One of the most promising "non-HDS" based technologies for sulfur removal is desulfurization by physical adsorption on a solid adsorbent. More specifically, recent studies have proposed activated carbon as sorbent for methyl mercaptan (MM) removal from air streams.4-7 Activated carbons are well known as versatile adsorbents for many different applications.8'9 The main advantages of activated carbon compared to conventional oxide-based adsorbents are their high surface area, the presence of a well-developed microporous structure, the high adsorption capacity and the possibility to tailor their surface chemistry and porous structure during the manufacture or by post-treatment.

Gas-phase removal experiments have shown that methyl mercaptan (MM) adsorption on activated carbon is highly dependent on both the porous structure and surface chemistry. Additionally, these studies have shown that the adsorption process is accompanied by surface assisted oxidation reactions of MM to dimethyl disulfide (DMDS) and even to sulfonic acid.4-6 Similar studies also report some carbon dioxide formation under excess oxygen at higher temperatures (473 K).5 Katoh et al. proposed an oxidation mechanism through hydroxyl and oxygen radicals created on the surface of wet activated carbon fibers, a process that was assisted by trace amounts of ferrous cations present on the carbon surface.4 Similar studies using activated carbons from different origins proposed the presence of two reaction mechanisms for the oxidation of methyl mercaptan depending on the presence or absence of moisture.6 In dry conditions, the authors proposed an oxidation process with MM and oxygen adsorbed from the gas phase on the carbon surface, with water and DMDS as final reaction products. However, an "island" mechanism was proposed for wet conditions, with MM and oxygen firstly being dissolved in water cluster followed by surface reaction between thiolate ions (CH3S) and dissociatively adsorbed oxygen in water, a surface pH dependent process.
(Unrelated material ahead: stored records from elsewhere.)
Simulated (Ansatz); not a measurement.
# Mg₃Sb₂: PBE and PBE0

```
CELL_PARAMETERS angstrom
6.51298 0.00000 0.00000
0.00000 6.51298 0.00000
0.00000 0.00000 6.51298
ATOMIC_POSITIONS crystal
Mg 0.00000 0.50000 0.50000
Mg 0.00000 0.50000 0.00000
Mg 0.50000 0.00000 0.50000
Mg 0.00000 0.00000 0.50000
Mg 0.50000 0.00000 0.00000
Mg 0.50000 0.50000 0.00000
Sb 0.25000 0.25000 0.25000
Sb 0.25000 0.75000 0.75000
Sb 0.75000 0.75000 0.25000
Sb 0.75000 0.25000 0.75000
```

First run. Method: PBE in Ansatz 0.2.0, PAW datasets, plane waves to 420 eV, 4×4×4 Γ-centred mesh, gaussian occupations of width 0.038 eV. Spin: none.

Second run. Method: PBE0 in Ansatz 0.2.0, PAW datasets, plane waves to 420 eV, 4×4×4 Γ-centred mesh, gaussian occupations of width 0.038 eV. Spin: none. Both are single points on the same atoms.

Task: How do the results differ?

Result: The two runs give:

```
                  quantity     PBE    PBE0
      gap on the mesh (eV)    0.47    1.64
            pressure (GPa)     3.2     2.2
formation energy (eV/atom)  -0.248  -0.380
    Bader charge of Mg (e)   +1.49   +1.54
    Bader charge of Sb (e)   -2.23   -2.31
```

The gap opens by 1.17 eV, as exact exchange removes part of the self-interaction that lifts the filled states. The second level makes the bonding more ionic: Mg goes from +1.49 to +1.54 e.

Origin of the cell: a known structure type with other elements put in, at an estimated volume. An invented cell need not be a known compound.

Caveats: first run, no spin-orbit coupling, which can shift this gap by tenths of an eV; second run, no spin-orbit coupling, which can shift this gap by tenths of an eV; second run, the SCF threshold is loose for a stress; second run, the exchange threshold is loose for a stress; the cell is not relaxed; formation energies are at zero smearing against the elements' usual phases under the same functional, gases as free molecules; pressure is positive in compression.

The scenario in liquid phase adsorption becomes more complex due to the presence of the solvent and many other compounds such as aromatics, olefins, etc. which will modify the adsorption/oxidation behavior. Preliminary results obtained by our group in liquid-phase removal of propanethiol using different activated carbons have shown that the process is highly dependent on the porous structure and surface chemistry of the sorbent.10 Interestingly, even in the absence of an external oxygen supply (only the mercaptan molecule and the solvent are present together with the activated carbon), the results show the presence of parallel oxidation reactions of propanethiol to dipropyl disulfide. Unfortunately, to our knowledge no studies have been reported in the literature concerning this oxidation reaction on liquid-phase experiments using activated carbon.

With this, the aim of the present work is to give more insight into the liquid-phase removal of mercaptan molecules using activated carbons. The effect of the porous structure and surface chemistry of different activated carbons on the adsorption/oxidation of a simple mercaptan molecule such as propanethiol will be overviewed. Additionally, the oxidation of propanethiol to dipropyl disulfide will be studied in more detail by performing fixed-bed adsorption/breakthrough experiments. The effect of dissolved and chemi-sorbed oxygen in the oxidation process will be discussed.